Countdown to Looking Glass (1984 TV Movie)
10/10
The last shot of this movie chills me to the bone...
2 June 2004
Warning: Spoilers
Don't read if you want to be surprised (Spoiler alert)

CTLG was another in the line of "nuclear war/confrontation" movies of the early 80s, along with "The Day After", "Threads", "By Dawn's Early Light", and "Special Bulletin". And of the "nuclear war" movies ("Special Bulletin" was about domestic terrorism using nukes), it was clearly the most chilling, at least to me.

Although I'm not certain, I believe that the movie was Canada's contribution to the genre; most of the actors are Canadian, and the "newscasts" during the movie happen on a network that begins with the letter "C".

The movie begins with a group of countries forming a "debtor's cartel" and defaulting on billions of dollars of payments to the US for loans made, and escalates from there into an oil embargo, and then clashes in the middle east. Through the movie we get the inside scoop on what's going on in Washington from a reporter working the story (Helen Shaver) and her boyfriend, who works in the White House (Michael Murphy). And we get how it is presented to the public on a network news program.

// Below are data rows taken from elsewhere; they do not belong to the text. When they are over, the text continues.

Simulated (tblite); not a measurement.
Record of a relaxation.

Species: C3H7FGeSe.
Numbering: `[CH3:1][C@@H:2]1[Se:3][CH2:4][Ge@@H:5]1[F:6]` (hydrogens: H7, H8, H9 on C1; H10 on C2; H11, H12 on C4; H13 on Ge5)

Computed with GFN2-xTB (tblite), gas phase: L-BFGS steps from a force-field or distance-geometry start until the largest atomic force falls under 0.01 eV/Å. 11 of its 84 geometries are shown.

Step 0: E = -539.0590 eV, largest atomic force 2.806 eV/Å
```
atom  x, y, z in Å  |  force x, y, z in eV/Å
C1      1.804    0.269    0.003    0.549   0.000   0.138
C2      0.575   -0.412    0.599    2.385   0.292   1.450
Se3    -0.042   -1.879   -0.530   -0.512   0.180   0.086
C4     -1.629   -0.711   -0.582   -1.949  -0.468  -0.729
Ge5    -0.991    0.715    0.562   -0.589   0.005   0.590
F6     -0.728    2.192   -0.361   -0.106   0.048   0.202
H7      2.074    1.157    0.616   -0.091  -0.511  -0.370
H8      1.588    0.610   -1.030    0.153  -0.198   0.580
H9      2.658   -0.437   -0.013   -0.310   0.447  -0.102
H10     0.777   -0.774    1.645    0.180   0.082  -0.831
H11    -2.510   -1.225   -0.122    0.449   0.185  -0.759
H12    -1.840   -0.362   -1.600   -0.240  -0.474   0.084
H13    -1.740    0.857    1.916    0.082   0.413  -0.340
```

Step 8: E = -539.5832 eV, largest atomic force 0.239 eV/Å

As the movie nears it's climax, the network's star reporter (Scott Glenn, doing some of his finest work as one of the most underrated actors of all time), aboard a US battleship in the Persian Gulf, is on the air with the network, live, when two nuclear bombs are used. All hell breaks loose.

The final shot of the movie is the President's Plane taking off from Andrews AFB in Washington late that night and the shot freeze-frames on the engines of the plane heading into the distance as the news coverage in the background goes to the piercing alarm used by the Emergency Broadcast System, and the announcer entones that the code name for nuclear war is Looking Glass. I was barely out of my teens when I first saw this movie, and it chilled me to the bone...and to this day, the site of a plane arching off into the night will bring the end of this movie back to my mind...

The movie is extremely (and I mean EXTREMELY) hard to find; i've long lost my video of it, and I would LOVE to see it come out on DVD. To my knowledge, at least where i've been, it's been seen or made available only three times. It originally aired as a feature on either HBO or Showtime (I forget which), then made it's way to the Fox Network as a "movie of the week" entry early in that network's history, and I have seen it only one other time, in a syndication movie package that aired on my local UPN affiliate sometime in the mid 90s.

If it ever airs in your area, GO OUT OF YOUR WAY TO SEE IT. Especially if you like this genre of film. It can be a bit slow moving at times, but overall, the experience will be a satisfying one.